How Africa’s women traders are poised to drive regional integration

Wed, Apr 14, 2021
By editor
4 MIN READ

Africa, Women

AFRICAN women represent more than 70 per cent of workers in the informal sector. However, many women continue to face barriers to trade opportunities, such as access to raw materials, increased economies of scale, integration into regional and global value chains, technological challenges, and access to finance to name a few.

The Economic Community of West African States, ECOWAS, in partnership with the United Nations Development Programme, UNDP, is delivering a series of three-day capacity-building workshops in Ghana and Cote d’Ivoire for women traders and producers in the ECOWAS region with the aim of guiding them on market entry and operations under the African Continental Free Trade Area, AfCFTA.

The first workshop kicked off on Tuesday in Accra, Ghana – the headquarters of the AfCFTA Secretariat and convenes 20 women traders from the five English-speaking member states of the ECOWAS region (Nigeria, Ghana, Sierra Leone, Liberia and Gambia). They represent the agricultural, agro-processing, textiles, and arts and crafts sectors, as well as trade development agencies.

Bolanle Adetoun, Acting Director of the ECOWAS Gender Development Centre, who represented ECOWAS Commissioner for Social Affairs and Gender, Siga Fatima Jagne, noted that women traders “play critical roles in African economies. The capacity building programme is intended to highlight opportunities within the AfCFTA for ECOWAS traders, especially women, and contribute to an understanding of strategies and approaches to enhance value addition for goods and services within the framework of the AfCFTA.”

The workshop aims to foster direct linkages between SMEs in the ECOWAS region and SMEs and trade groups in Central, East and Southern Africa and various trade facilitation agencies will provide practical information to guide market entry and operations for SMEs. The sessions include topics on understanding the AfCFTA, ECOWAS and the AfCFTA, importing and exporting in the AfCFTA, AfCFTA opportunities in Central, East and Southern Africa, financing scaling in the AfCFTA, and operational tools of the AfCFTA.

Women and youth, two groups with the potential to drive the transformation of Africa’s economies, must be mainstreamed into national and continental frameworks in order to guarantee and fully harness the benefits of the AfCFTA.

“Women must lead the way for economic independence in Africa,” emphasized Silver Ojakol, Chief of Staff at the AfCFTA Secretariat. “40% of intra-African trade is dominated by micro, small and medium-sized enterprises, MSMEs. These businesses are mostly managed by women and youth and form a significant segment of the export portfolio within Africa.

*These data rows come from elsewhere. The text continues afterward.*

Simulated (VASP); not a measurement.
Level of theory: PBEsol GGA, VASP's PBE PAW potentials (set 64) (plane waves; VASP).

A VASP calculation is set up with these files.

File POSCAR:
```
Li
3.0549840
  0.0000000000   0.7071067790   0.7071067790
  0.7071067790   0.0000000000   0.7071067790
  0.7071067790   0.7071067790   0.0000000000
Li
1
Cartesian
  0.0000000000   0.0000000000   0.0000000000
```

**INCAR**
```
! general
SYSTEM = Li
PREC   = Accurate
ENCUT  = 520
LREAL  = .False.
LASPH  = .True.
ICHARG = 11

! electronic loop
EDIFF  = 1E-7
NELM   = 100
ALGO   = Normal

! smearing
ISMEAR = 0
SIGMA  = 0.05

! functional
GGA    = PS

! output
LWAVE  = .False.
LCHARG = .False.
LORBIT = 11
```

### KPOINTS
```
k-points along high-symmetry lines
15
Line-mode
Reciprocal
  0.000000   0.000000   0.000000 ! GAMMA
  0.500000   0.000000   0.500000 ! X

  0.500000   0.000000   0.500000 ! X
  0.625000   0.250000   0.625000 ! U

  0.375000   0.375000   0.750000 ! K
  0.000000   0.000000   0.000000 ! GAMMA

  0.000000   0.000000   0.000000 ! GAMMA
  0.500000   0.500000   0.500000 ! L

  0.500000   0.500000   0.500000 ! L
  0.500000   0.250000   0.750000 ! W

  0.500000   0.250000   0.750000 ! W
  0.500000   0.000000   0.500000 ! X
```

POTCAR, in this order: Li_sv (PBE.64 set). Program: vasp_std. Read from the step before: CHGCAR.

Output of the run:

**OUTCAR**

The three-day workshop will highlight the requirements for exports to various African countries, discuss e-commerce as a tool for exploring new markets, and provide an overview of financing instruments that can be utilized by women-led SMEs as they scale across borders.

“Women are Africa’s traders. If you look at any market, and in fact any border of this continent, the majority of traders will be women,” remarked Silke Hollander, UNDP Deputy Resident Representative in Ghana.

“However, women remain at the lower rung of value chains in the agricultural and services sectors. The AfCFTA must account for and address the challenges women face.”

Trading under the preferential terms of the AfCFTA commenced on 1 January 2021. The AfCFTA will create an African market for goods and services covering 1.2 billion people and a combined Gross Domestic Product of US$3 trillion, building on the progress towards integration achieved in regional economic communities such as ECOWAS. All ECOWAS member states have signed the AfCFTA Agreement, and 12 of 15 member States have deposited instruments of ratification.

Representing the ministry of trade and industry in Ghana, Kosi Yankey, CEO of the Ghana Enterprises Agency, urged the participants to “work together and not in silos”, adding, “we want an inclusive strategy for implementation. 80% of businesses are SMEs and we cannot implement the AfCFTA without focusing on SMEs. That would leave out a whole generation of economic development in any nation.”

The AfCFTA will create opportunities for traders, producers, service providers and investors originating in the ECOWAS region to source cheaper inputs, scale businesses, increase exports, especially of value-added products, and develop beneficial regional value chains; intra-African trade records a higher incidence of trade in higher-value goods, highlighting the market opportunity for producers originating in ECOWAS.

The workshop series is part of a larger capacity-building programme on the AfCFTA, which commenced with a training of trainers in Freetown, Sierra Leone on 7-9 April. A second workshop will convene French and Portuguese-speaking traders and trade associations in Abidjan, Cote d’Ivoire on 20-22 April.

The series is organised in partnership with the AU Commission, AfCFTA Secretariat, UN Economic Commission for Africa, the International Trade Centre, Afrexim Bank and GIZ.